Amsterdam’s street furniture is impressively diverse in materials, styles, and multiple levels of permanence/formality. When contrasted with the recent examples of the city’s hostile design, it casts Amsterdam as a city with a set of strongly-defined guide-rails and borders for pedestrians’ street-level experience. Whether or not you can sit, walk, or enjoy a meal somewhere is rarely ambiguous. As the capabilities to surveil and sense the urban environment and how it is being used continue to develop, I’m curious how/if Amsterdam decides to pursue the ability to do so, and how that unfolds upon the city’s weathered cobblestones.
Above is a nice way to amplify the possibilities and functionality of a public bench, in this case through contributing a “public table” to go along with it. The positioning next to the sign warning passersby that they cannot enjoy alcoholic beverages there is ironic, considering what an appealing setup the anonymous creators have made for doing just that. For whom is this sign really meant to apply – locals, or non-local tipplers?
While the positioning of the sign leaves little ambiguity about whether drinking is acceptable whilst sitting on the bench, what’s the “effective domain” of such this sign beyond the bench? APV in Dutch is short for “Algemene Plaats Verordening” – or “general local regulation”. To my knowledge, Amsterdam has no “container law” as in the US, and drinking alcohol outside is generally tolerated throughout the city. So where does this sign hold sway? Reading distance? A stone’s throw? As cities grow increasingly able to sense what their citizens do, who will decide how and whether this ordinance is enforced, and the consequences of violating it?

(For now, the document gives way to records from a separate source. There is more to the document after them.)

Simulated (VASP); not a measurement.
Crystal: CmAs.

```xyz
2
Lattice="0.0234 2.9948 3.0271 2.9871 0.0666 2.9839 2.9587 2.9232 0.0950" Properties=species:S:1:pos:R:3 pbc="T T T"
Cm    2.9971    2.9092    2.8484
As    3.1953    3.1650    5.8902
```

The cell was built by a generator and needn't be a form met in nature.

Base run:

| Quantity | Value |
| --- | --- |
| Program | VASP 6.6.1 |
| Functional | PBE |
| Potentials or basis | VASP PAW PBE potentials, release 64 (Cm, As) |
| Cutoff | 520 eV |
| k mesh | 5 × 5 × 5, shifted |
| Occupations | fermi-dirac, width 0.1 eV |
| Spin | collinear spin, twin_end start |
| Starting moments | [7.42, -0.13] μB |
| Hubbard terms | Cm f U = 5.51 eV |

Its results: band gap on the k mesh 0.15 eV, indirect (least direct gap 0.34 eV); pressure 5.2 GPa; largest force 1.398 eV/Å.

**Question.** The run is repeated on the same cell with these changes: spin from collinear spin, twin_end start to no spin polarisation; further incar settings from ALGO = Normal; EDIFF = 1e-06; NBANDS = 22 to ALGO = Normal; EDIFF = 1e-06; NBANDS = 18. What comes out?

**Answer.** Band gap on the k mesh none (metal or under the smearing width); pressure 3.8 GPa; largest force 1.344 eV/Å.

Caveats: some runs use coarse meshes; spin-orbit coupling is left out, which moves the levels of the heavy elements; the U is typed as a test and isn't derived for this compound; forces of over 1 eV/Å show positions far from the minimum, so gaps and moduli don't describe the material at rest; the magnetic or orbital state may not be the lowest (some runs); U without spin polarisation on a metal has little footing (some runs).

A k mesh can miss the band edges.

Finally, the relationship between this set of off-sidewalk furniture and the sign in the adjacent window stood out – was this meant as a plea to the owners of this street furniture, who seem to be ignoring the small paper sign’s entreaties to pick up one’s trash and not toss cigarette butts on the ground? Or are the sign-poster and furniture-owners one and the same, with the sign being an outward-facing plea to “[keep] it nice”? As intelligence is baked into more elements of our daily lives, how might that change how (and by who) these pieces of public (and semi-public) infrastructure are used?